Bringing home the bacon means doing what the elected officials’ largest political donors (known derisively as “special interests”, as opposed to the general interest of the public) want done, whether it’s passing regulations that will help them and/or hurt their competition, or securing funding for programs they want.  The money these donors provide is essential to the officials’ reelection efforts, so these donors always have their ear.  For example Nevada Senator Harry Reid, a Democrat, regularly ‘brings home the bacon’ for the casino industry there, making sure that the regulations the casinos want get passed and ones they don’t want don’t get passed.  Many legislators in West Virginia and Kentucky have similar relationships with the coal industry and many in Michigan have them with the auto industry.  The petroleum industry donates heavily to officials in Texas, Alaska, Louisiana and Oklahoma.  Etc.

To some extent this is unavoidable because political campaigns cost money.  And it’s also true that, when Washington doles out money, it’s our money it’s doling out – and we want it back.  So to get it back, as many of us as can afford to lobby Washington do so to get it back.  But when it comes back, it does so with the strings Washington wants attached to it.  To make sure we like those strings, we lobby for the strings also.  This leads to a war of anyone against everyone else to get control of the coercive power of the federal government to feather their own nests.
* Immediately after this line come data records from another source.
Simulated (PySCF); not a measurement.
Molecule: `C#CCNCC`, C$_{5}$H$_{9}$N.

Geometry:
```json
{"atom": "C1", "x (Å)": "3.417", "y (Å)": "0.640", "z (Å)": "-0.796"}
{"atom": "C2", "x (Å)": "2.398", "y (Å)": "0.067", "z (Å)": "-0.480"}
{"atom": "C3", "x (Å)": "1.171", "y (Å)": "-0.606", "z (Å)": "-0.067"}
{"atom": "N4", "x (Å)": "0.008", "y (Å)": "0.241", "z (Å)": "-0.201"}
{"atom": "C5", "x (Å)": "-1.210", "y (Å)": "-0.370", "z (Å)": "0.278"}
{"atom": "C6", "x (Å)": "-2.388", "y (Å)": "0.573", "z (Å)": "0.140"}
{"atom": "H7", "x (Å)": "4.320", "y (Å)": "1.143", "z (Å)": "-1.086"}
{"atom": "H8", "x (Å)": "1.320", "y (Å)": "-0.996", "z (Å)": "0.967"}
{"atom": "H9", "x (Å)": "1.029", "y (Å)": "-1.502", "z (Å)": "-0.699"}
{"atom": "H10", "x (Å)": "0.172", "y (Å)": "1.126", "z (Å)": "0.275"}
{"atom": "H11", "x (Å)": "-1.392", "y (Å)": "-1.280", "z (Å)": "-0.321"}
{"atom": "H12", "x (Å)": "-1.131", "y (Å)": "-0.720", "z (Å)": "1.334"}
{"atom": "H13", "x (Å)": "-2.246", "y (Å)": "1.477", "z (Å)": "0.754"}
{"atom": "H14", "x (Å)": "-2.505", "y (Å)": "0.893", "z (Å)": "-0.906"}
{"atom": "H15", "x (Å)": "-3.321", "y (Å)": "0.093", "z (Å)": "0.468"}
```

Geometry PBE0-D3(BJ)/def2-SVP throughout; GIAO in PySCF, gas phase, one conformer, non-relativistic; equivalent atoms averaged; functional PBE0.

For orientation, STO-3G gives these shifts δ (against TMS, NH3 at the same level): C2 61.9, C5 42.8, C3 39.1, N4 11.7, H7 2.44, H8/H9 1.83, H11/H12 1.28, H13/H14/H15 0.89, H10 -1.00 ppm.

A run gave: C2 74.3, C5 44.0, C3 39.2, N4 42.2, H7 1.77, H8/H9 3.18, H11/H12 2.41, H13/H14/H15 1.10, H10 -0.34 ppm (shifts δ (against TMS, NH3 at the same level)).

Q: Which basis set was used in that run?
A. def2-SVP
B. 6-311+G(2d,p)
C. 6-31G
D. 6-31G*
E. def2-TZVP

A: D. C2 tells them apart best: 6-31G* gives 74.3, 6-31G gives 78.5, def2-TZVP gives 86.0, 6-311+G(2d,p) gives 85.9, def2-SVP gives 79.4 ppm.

Bringing home the bacon for a particular elected official’s biggest donors very often involves deal-making with other elected officials, often with opposing agendas, to get them to vote for what he wants in exchange for voting for what they want.  Because of this, for both liberals and conservatives to ‘bring home the bacon’, their agendas get watered down as they go on record periodically supporting things that go against their beliefs and which are opposed vehemently by a large number of their constituents.

None of this is really new or troublesome in and of itself.  In fact, this is the way government has run the country virtually forever, and we’ve still survived and thrived as a nation.  What is extremely troublesome, though, is how in recent decades the process of ‘bringing home the bacon’ has been  commandeered by liberal intellectuals, who act covertly by calling themselves “consultants”.

The “consultants” are people in Washington who act as advisors to elected officials, particularly newly elected ones who don’t know yet how to obtain the support they need to get legislation passed.  Although they claim to be “non-partisan” and work for both parties, the “consultants” are actually overwhelmingly on the side of liberals.  Many of them are university professors and their cronies who hate America and want to see our freedom, prosperity and exceptionalism destroyed.  In my post “The History of Thinking in Western History” (November 2015) I explain how American academia is currently in a non-thinking trend following the anti-thinking philosophical ideas of German philosopher Immanuel Kant, and hates countries and cultures, including the United States, which are based on thinking.

According to Douglas Brunt, author of the political novel The Means, the partisan divide among Americans is strong outside of Washington but not in it. Inside the Beltway consultants on opposing sides regularly meet to plan strategies, compare notes – and talk out of two sides of their mouths.  A consultant can tell Democrats to stand firm and never back down, and to go on the offensive against Republicans who won’t support them in bringing their legislation up for a vote for being “divisive”, “extremist” and “obstructionist”.  The same consultant, can then turn around and tell Republicans to “compromise” and “work with the other side”, etc.  If the Republicans fail to do so, the consultants warn, they will not be able to get enough support –either from their own side or the Democrats- to pass their ‘bring home the bacon’ legislation. With no intellectual voices in Washington to listen to in opposition to this line of reasoning, Republicans become scared – and mentally feel they have no choice but to back down and cave in.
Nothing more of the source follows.